If the United States invests between $5.4 and $33 trillion to avoid the effects of extreme warming and meet its current emissions reduction targets, it could actually achieve economic gains in the long run. These investments and policies have been termed a ‘self-preservation strategy’ by researchers. The same researchers asserted that most countries who meet their current targets will in fact experience future economic gains. However, to implement these strategies, nations must recognise the severity of global warming and work to develop low-carbon technologies.
Although the World Economic Forum has called the climate crisis the biggest risk to the economy and society in 2020, multiple factors make it difficult for individuals and policy makers to act on it. Climate change action requires a trade-off between short-term and long-term benefits. For example, Individuals may not make the switch to sustainable and greener products, while large corporations will prefer to utilise cheaper but unsustainable methods of manufacturing and governments may avoid large financial investments in developing greener technologies, despite them being more cost-effective in the long run.

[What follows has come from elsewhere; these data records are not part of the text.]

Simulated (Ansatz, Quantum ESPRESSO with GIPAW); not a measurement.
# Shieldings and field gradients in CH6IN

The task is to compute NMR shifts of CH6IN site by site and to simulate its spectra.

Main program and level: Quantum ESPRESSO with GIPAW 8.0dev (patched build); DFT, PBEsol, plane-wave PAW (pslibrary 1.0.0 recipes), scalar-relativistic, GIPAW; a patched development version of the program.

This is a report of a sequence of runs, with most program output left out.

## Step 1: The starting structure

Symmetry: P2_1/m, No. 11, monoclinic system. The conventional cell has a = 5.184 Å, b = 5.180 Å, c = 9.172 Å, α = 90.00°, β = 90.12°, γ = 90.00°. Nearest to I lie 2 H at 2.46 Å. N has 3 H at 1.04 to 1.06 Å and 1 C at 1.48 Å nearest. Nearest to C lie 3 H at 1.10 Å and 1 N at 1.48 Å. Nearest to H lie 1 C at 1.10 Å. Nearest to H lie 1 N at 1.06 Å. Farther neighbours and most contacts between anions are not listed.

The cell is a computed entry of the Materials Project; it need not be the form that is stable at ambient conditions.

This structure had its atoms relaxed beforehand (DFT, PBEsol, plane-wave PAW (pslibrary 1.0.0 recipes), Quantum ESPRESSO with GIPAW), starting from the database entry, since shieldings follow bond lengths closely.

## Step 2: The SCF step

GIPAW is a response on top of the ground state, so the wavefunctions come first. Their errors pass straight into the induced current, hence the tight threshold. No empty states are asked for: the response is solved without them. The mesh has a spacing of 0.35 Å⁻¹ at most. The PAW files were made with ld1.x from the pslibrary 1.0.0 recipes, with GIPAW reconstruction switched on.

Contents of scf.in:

Other hindrances include the climate crisis being a nonlinear problem, with people not feeling the impacts until tipping points are reached and it becomes too late to act. Furthermore, construal level theory states that people not directly affected by climate change psychologically process it as an abstract concept, which does not motivate them to act as forcefully as if they were directly affected.
While the future is always uncertain, studies have revealed that these ‘self-preservation strategies’ would reap economic gains in the long term. Although it is difficult for individuals, corporations and governments to make this trade-off between short term and long term benefits, it is vital that nations stop ignoring the climate crisis and realise its intensity, invest in low-carbon technologies, and meet the current targets to avoid facing large losses, both to the economy and human health. Furthermore, as developing countries are more sensitive to the climate crisis and face a larger risk, it is important for wealthier nations to provide support and share knowledge of new technologies to reduce the impact to the global economy.